Feast For Thieves (A Rowdy Slater Novel)
written by Marcus Brotherton
published by River North
About the book – from Goodreads: Sergeant Rowdy Slater is the most skilled-and most incorrigible-soldier in Dog Company, 506th PIR, 101st Airborne, an elite group of paratroopers fighting for the world’s freedom in World War II.
Through a bizarre set of circumstances, Rowdy returns to the States after the war, turns his life around, and falls into the only job he can find-preacher at the sparsely populated community church in Cut Eye, Texas, a dusty highway town situated at the midpoint of nowhere and emptiness.
The town’s lawman, suspicious that Rowdy has changed his ways only as a cover up, gives an ultimatum: Rowdy must survive one complete year as Cut Eye’s new minister or end up in jail.
At first Rowdy thinks the job will be easy, particularly because he’s taking over for a young female missionary who’s held the church together while the men were at war. But when a dark-hearted acquaintance from Rowdy’s past shows up with a plan to make some quick cash, Rowdy becomes ensnared due to an irrevocable favor, and life turns decidedly difficult.
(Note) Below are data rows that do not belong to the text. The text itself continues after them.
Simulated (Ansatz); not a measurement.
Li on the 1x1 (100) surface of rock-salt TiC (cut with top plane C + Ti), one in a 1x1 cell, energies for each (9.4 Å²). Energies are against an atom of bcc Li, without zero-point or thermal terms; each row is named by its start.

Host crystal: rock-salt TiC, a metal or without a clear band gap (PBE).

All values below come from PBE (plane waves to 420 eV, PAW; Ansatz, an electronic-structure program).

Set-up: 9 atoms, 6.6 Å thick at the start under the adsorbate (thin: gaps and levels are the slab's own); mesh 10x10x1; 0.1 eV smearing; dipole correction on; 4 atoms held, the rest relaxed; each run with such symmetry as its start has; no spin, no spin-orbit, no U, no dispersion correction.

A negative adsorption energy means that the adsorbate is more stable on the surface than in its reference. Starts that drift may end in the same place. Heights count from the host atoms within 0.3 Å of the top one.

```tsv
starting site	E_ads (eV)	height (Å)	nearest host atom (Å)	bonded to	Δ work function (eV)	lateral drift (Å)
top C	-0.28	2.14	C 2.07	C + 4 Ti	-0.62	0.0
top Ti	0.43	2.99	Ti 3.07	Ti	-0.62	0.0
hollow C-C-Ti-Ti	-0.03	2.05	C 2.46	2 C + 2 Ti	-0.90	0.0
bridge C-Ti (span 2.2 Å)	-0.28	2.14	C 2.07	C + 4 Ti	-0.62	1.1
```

Rowdy’s a man used to solving problems one of two ways: with his rifle or with his fists. Will he be able to thwart his old friend’s evil schemes while remaining true to his new higher calling?
This is a wild ride of a book bursting with a bank robbery, kidnapping, desperate prayers, and barroom brawls. Before the smoke clears, all sides just might end up getting exactly what they want.
Marcus, you just released your debut novel, Feast for Thieves. Tell us about it. The book starts off with a bang, and the action continues nonstop. It’s the story of a paradoxical hooligan named Rowdy Slater, told in first person through his eyes.
He’s an elite incorrigible paratrooper from WWII who comes home to Texas, changes his life around, and through a bizarre set of circumstances is forced to become a preacher for one year in a small town called Cut Eye.
So, where did you get the idea for the book? My inspiration came from a real life paratrooper from WWII named Wayne “Skinny” Sisk. Sisk was highly skilled but incorrigible. After the war, Skinny turned his life around, and eventually became a preacher. He died in 1999 in West Virginia.
None of the specifics of Sisk’s life were used in this novel. Yet that big idea sat in my mind a long time. An elite incorrigible paratrooper becomes a minister. Here’s a man used to solving problems with a rifle or his fists …
What sort of wild-hearted minister might such a man make?
With all the barroom brawls, flying fists, and other crazy antics, it’s seems like the kind of story that would appeal primarily to men. But you’re getting a lot of positive feedback from women. Absolutely. Women love the book too. The characters are rich, and there’s a strong romantic plotline running through the book.
Reverend Rowdy Slater would be hard-pressed to admit it, but he’s falling in love with Bobbie Barker, the church’s willowy missionary who held the church together while the men were at war. She’s smart and funny and has a penchant for quoting horrible poetry.
Rowdy needs to stick close to her, because she’ll turn out to be exactly what he needs in the end.
Rowdy makes a lot of crazy decisions but somehow, readers can’t help loving him. Why do you think his character appeals so much to readers and what do you hope they learn from him? Rowdy’s a lovable scoundrel, through and through. He’s tough yet tender, wayward yet upright. Rowdy understands what it means to be broken, to have a past life that’s full of mistakes. He enters his new job with a humility for the frailty of humanity. He’s compassionate for the underdog, for the person who’s made desperate choices.
Overall, this is a book about a soldier coming home from a war and the journey he takes in his soul toward change. Rowdy encounters this gift from Providence, this feast of undeserved favor, and is invited to come and dine.
The story contains layers of meaning. It makes you think and feel and contemplate life. You could read it once, set it aside for a year and then read it again, and see new nuances in the narrative.
You’ve written more than 25 books, including a New York Times bestseller, but this is your first novel. What motivated you to give fiction a try? Fiction offered me a big blank canvas that allowed me to be as creative as I could be. With a novel, I found I needed to bring alive everything. The characters. The story. The world they live in. The conflicts and challenges that arise. How the characters overcome those obstacles. How everything resolves satisfyingly at the end.
What’s next for you? Rowdy’s world is populated with a wild mix of ex-military men, women of ill repute, jail house bandits, guys who like to fight, cranky church secretaries, orphans, sheriffs, nearly-dead store owners, beautiful smart women who can handle rifles, and good cooks.
There’s plenty of potential to keep Rowdy going and turn it into a series.
About the author: Marcus Brotherton is a journalist and professional writer known internationally for his books and literary collaborations with high-profile public figures, humanitarians, inspirational leaders, and military personnel. He has authored or coauthored more than 25 books, including the New York Times bestseller, We Who Are Alive and Remain.